Glass was a luxury material, and the production of glass was a closely guarded technological secret reserved for the large palace industries of powerful states.
By the 15th century BC, extensive glass production was occurring in Western Asia, Crete, Egypt, and Greece.
The earliest glass vessels were 'core-formed', produced by winding a ductile rope of heated glass round a shaped core of sand and clay over a metal rod, then fusing it with repeated reheating. The first glassmaking "manual" dates back to 650 BC.
During the Greek Hellenistic period, many new techniques of glass production were introduced and glass began to be used to make larger pieces, notably table wares.
Roman Glass production, however, used a white silica sand for the production of glass within the Roman Empire, due to its high purity levels.
During the 1st century BC, Glass Blowing was discovered on the Syro-Judean coast, revolutionizing the industry.
Glass vessels were now inexpensive compared to pottery vessels. A growth of the use of glass products occurred throughout the Roman world.
Cast glass windows, even though with poor optical qualities, began to appear in the most important buildings in Rome and the most luxurious villas of Herculaneum and Pompeii.
Over the next 1,000 years, glass making and working continued and spread through Southern Europe and beyond.
By the end of the 1st century AD, large scale manufacturing, primarily in Alexandria, resulted in the establishment of glass as a commonly available material in the Roman world.

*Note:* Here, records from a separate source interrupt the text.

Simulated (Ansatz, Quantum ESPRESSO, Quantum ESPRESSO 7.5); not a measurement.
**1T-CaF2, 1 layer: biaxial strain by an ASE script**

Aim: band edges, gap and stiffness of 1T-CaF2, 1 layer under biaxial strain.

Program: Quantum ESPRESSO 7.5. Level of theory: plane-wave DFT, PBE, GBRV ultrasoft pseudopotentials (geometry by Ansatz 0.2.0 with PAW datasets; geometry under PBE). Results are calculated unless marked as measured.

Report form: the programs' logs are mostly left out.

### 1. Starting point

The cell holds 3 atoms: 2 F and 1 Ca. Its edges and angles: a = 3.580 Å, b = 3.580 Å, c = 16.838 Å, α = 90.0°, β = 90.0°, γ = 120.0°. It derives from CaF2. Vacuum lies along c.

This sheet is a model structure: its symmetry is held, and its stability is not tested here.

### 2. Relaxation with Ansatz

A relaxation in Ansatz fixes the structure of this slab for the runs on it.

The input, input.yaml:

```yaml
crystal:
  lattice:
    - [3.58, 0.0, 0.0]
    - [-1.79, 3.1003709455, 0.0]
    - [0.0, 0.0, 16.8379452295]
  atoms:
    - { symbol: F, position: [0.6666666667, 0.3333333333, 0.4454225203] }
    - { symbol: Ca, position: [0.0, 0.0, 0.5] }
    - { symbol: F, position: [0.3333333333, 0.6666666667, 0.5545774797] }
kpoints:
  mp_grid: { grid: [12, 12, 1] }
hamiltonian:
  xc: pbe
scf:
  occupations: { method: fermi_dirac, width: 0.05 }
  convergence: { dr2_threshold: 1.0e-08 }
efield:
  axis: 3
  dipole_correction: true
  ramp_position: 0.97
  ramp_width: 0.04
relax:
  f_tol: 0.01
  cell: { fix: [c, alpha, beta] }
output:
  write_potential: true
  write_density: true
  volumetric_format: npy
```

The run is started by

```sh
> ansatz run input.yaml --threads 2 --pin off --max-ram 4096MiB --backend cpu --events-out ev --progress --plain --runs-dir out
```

The Roman tradition of very fine glassmaking did not continue in the Middle Ages.
Only at the end of the period did European glass vessels once again become very fine in quality.
By the 11th century, clear glass mirrors were being produced in Spain.
The center for luxury Italian Venetian glassmaking from the 14th century, was the island of Murano, which developed many new techniques and became the center of a lucrative export trade in Dinnerware, Mirrors and other items.
The use of glass as a building material, was heralded by 'The Crystal Palace' of 1851, to house the 'Great Exhibition' in London.
This revolutionary new building inspired the public use of glass as a material for architecture.
The rest of the story, is Glass history ...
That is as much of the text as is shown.